New York pushes back, so Amazon rethinks its options for a new HQ

Citizens, civic groups, and New York politicians are casting doubt on the state’s joy over Amazon’s earlier decision to open one of two new satellite headquarters campuses in Queens. As a result of the hefty pushback, Amazon is re-thinking its decision, according to The Washington Post.

Virginia is reportedly happy with Amazon’s plans to build the second of two remote headquarters in Arlington; Tennessee is all-in for the prospect of 5,000 new employees at a new Amazon facility, to the tune of a $15.2 million state-supported infrastructure package including roads, sewers, and more.

But New York isn’t feeling the love.

Citing two people who spoke only on the condition of anonymity, The Washington Post reported Amazon is exploring alternative sites for the planned New York campus while reassessing the Empire State situation.

Contrasting New York’s reception of Amazon’s expansion plans to the incentive-loaded open arms extended by Virginia and Tennessee, an unnamed source clued into Amazon’s said, “The question is whether it’s worth it if the politicians in New York don’t want the project, especially with how people in Virginia and Nashville have been so welcoming.”

When they announced Amazon’s Long Island City, Queens neighborhood selection, New York Governor Andrew Cuomo and New York City Mayor Bill de Blasio said Amazon’s presence would generate $27 billion in projected tax income, millions of square feet of headquarters commercial space, and as many as 40,000 new jobs.

Since the announcement, New York state and Big Apple politicians have challenged the decision with a fervour that continues to intensify.

Freshman U.S. Representative Alexandria Ocasio-Cortez is among the politicians, officials, and citizen groups garnering resistance to Amazon’s project. Among other points, the detractors draw comparisons to Amazon’s prime headquarters city Seattle’s dysfunctional housing crisis, transportation system, and the growing financial disparity between those who do and those who do not work for Amazon.

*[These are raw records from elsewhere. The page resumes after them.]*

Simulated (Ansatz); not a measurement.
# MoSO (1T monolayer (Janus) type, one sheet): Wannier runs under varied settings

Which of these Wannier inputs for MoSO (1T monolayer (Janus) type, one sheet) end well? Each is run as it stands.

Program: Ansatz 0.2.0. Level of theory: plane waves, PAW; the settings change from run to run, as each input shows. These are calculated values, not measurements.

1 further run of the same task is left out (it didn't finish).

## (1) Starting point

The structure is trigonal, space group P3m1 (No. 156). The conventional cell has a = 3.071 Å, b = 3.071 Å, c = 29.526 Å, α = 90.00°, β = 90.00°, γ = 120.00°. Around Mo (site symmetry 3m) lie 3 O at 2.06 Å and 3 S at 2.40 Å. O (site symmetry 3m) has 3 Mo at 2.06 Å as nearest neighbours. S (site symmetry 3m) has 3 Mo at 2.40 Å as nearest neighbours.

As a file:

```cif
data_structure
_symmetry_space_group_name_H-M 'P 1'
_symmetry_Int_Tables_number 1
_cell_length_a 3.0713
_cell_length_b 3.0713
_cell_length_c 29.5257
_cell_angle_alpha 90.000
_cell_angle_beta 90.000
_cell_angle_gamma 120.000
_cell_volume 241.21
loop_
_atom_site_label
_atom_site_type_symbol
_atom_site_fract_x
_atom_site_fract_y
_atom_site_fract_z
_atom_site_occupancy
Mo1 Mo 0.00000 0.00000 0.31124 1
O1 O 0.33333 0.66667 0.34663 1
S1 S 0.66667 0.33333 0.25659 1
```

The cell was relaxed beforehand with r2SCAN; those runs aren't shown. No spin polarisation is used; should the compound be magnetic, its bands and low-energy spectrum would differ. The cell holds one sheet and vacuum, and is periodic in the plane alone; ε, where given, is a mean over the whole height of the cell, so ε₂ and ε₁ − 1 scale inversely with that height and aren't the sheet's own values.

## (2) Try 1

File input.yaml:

No decision to change plans appears imminent by Amazon and Cuomo didn’t hold back when The Washington Post asked him to comment.

“It’s a very small group of politicians who are pandering to the local politics,” Cuomo said. “The problem is the state Senate has adopted that position, and that’s what could stop Amazon. And if they do, I would not want to be a Democratic senator coming back to my district to explain why Amazon left. … It is the largest economic development transaction in the history of the state of New York.”